I have come up with two approaches for the table schema and indexing.

Approach 1

CREATE TABLE `document` (
  `id` INT UNSIGNED NOT NULL AUTO_INCREMENT,
  `category_id` MEDIUMINT NULL,
  `nosql_document_id` VARCHAR NULL,
  `sort_criteria_1` MEDIUMINT NULL,
  `sort_criteria_2` MEDIUMINT NULL,
  `sort_criteria_3` MEDIUMINT NULL,
  PRIMARY KEY (`id`),
  INDEX `idx_cat_sc1` (`category_id` ASC, `sort_critetia_1` ASC),
  INDEX `idx_cat_sc2` (`category_id` ASC, `sort_critetia_2` ASC),
  INDEX `idx_cat_sc3` (`category_id` ASC, `sort_criteria_3` ASC)
) ENGINE=InnoDB CHARACTER SET utf8;

Query for each sort criteria would look like this:

SELECT id FROM document WHERE category_id = 1 ORDER BY sort_criteria_1 LIMIT 50,50;
SELECT id FROM document WHERE category_id = 1 ORDER BY sort_criteria_2 LIMIT 50,50;
SELECT id FROM document WHERE category_id = 1 ORDER BY sort_criteria_3 LIMIT 50,50;

Approach 2

CREATE TABLE `document` (
  `id` INT UNSIGNED NOT NULL AUTO_INCREMENT,
  `category_id` MEDIUMINT NULL,
  `nosql_document_id` VARCHAR NULL,
  `sort_criteria_id` TINYINT NULL,
  `sort` MEDIUMINT NULL,
  PRIMARY KEY (`id`),
  INDEX `idx_cat_combo` (`category_id` ASC, `sort_criteria_id` ASC, `sort` ASC)
) ENGINE=InnoDB CHARACTER SET utf8;

Query for each sort criteria would look like this:

SELECT id FROM document WHERE category_id = 1 AND sort_criteria_id = 1 ORDER BY sort LIMIT 50,50;
SELECT id FROM document WHERE category_id = 1 AND sort_criteria_id = 2 ORDER BY sort LIMIT 50,50;
SELECT id FROM document WHERE category_id = 1 AND sort_criteria_id = 3 ORDER BY sort LIMIT 50,50;

With 1 Million documents I would need 1M records in first approach, and 3M records in second approach, which uses:

Approach 1: 129M total table size.

Approach 2: 193M total table size.

Assuming I will not need more than 3 sort criterias:

Questions I have:

  1. Can I assume that Approach 1 is better in speed because of overall smaller data and index size?
  2. Would it make sense to have covering index here so that nosql_document_id is always in clustered index? (id, nosql_document_id)
  3. Are there any better approaches to accomplishing above that I should consider? I could not think of a way to have a clustered covering index including ordering. Is there a way?

UPDATE 1

It would probably make sense to replace Approach 2 with following:

Approach 3

CREATE TABLE `category` (
  `id` INT UNSIGNED NOT NULL AUTO_INCREMENT,
  `name` VARCHAR(255) NOT NULL,
  PRIMARY KEY (`id`)
) ENGINE=InnoDB CHARACTER SET utf8;

CREATE TABLE `list` (
  `id` INT UNSIGNED NOT NULL AUTO_INCREMENT,
  `category_id` MEDIUMINT UNSIGNED NOT NULL,
  `sort_criteria_id` TINYINT UNSIGNED NOT NULL,
  PRIMARY KEY (`id`),
  INDEX `idx_combo` (`category_id` ASC, `sort_criteria_id` ASC)
) ENGINE=InnoDB CHARACTER SET utf8;

CREATE TABLE `document` (
  `id` INT UNSIGNED NOT NULL AUTO_INCREMENT,
  `list_id` INT UNSIGNED NOT NULL,
  `nosql_document_id` VARCHAR NULL,
  `sort` MEDIUMINT UNSIGNED NULL,
  PRIMARY KEY (`id`),
  INDEX `idx_combo` (`list_id` ASC, `sort` ASC)
) ENGINE=InnoDB CHARACTER SET utf8;

However this till does not address the issue of having 3 duplicate records for same data as @rick-james correclty points out. It feels like it comes down to flexibility to add new sort options in Approaches 2 and 3 vs more constrained but effective method of Approach 1.
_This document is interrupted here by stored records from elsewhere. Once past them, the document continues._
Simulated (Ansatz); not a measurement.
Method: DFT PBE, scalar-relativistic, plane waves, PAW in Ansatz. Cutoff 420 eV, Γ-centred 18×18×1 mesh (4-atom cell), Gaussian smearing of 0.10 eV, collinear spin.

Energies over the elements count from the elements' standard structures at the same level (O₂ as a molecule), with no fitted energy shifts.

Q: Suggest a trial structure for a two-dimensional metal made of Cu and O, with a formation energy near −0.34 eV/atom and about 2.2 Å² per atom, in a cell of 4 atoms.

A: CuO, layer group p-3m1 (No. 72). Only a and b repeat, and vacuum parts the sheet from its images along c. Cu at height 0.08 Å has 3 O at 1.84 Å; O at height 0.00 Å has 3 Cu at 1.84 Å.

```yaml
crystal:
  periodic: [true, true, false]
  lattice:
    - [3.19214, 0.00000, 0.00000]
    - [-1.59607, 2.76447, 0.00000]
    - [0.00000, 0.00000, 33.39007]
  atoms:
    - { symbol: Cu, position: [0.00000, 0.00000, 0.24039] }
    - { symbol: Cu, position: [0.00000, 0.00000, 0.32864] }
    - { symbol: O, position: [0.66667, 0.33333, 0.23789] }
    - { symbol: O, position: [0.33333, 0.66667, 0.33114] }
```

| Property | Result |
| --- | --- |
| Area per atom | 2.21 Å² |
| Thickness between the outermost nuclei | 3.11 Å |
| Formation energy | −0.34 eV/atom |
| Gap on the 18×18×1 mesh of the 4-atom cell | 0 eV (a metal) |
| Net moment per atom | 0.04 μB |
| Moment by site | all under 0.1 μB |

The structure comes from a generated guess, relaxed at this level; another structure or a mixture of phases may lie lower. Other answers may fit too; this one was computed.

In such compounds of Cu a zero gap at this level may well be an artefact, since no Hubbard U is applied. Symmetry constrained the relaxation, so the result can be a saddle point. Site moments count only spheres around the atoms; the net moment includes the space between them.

Further investigating size implications, I can tell that index size itself is almost identical, between approach 1 and 3. Only the size of data grows 3x due to primary id replicated. I wonder how this affects memory usage in innodb buffer. I do want all my indexes to be drawn from memory, does this mean that in terms of memory the approaches are same, and the difference is only in disk usage?

Here's results:

show table status from approach1;
+----------+--------+---------+------------+--------+----------------+-------------+-----------------+--------------+-----------+----------------+
| Name     | Engine | Version | Row_format | Rows   | Avg_row_length | Data_length | Max_data_length | Index_length | Data_free | Auto_increment |
+----------+--------+---------+------------+--------+----------------+-------------+-----------------+--------------+-----------+----------------+
| category | InnoDB |      10 | Dynamic    |    100 |            163 |       16384 |               0 |            0 |         0 |            101 |
| document | InnoDB |      10 | Dynamic    | 943703 |             39 |    37289984 |               0 |     83558400 |   6291456 |        1000001 |
+----------+--------+---------+------------+--------+----------------+-------------+-----------------+--------------+-----------+----------------+
2 rows in set (0.001 sec)

show table status from approach3;
+----------+--------+---------+------------+---------+----------------+-------------+-----------------+--------------+-----------+----------------+
| Name     | Engine | Version | Row_format | Rows    | Avg_row_length | Data_length | Max_data_length | Index_length | Data_free | Auto_increment |
+----------+--------+---------+------------+---------+----------------+-------------+-----------------+--------------+-----------+----------------+
| category | InnoDB |      10 | Dynamic    |     100 |            163 |       16384 |               0 |            0 |         0 |            101 |
| document | InnoDB |      10 | Dynamic    | 2986718 |             33 |    99205120 |               0 |     79314944 |   5242880 |        3000001 |
| list     | InnoDB |      10 | Dynamic    |     300 |             54 |       16384 |               0 |        16384 |         0 |            301 |
+----------+--------+---------+------------+---------+----------------+-------------+-----------------+--------------+-----------+----------------+
3 rows in set (0.001 sec)

Best Answer

A basic database principle is to avoid duplication of data. Option 2 has 3 rows with essentially the same basic data. So, a vote for Option 1.

Option 1 is smaller overall, so another vote for it.

If you get much past 3 sorts, the problem gets messier.

You are doing SELECT id. Was that a simplification for this discussion? If you really are selecting only id, then we should discuss that inefficiency.

"Covering" should always be considered, but since your queries do not mention nosql_document_id, there is no need for it to be in the index. (This harks back to my previous comment.)

A composite secondary index starting with the PRIMARY KEY is almost always useless.

Is some combination of columns unique and not-null? If so, can you get rid of id? If so, then this entire discussion changes.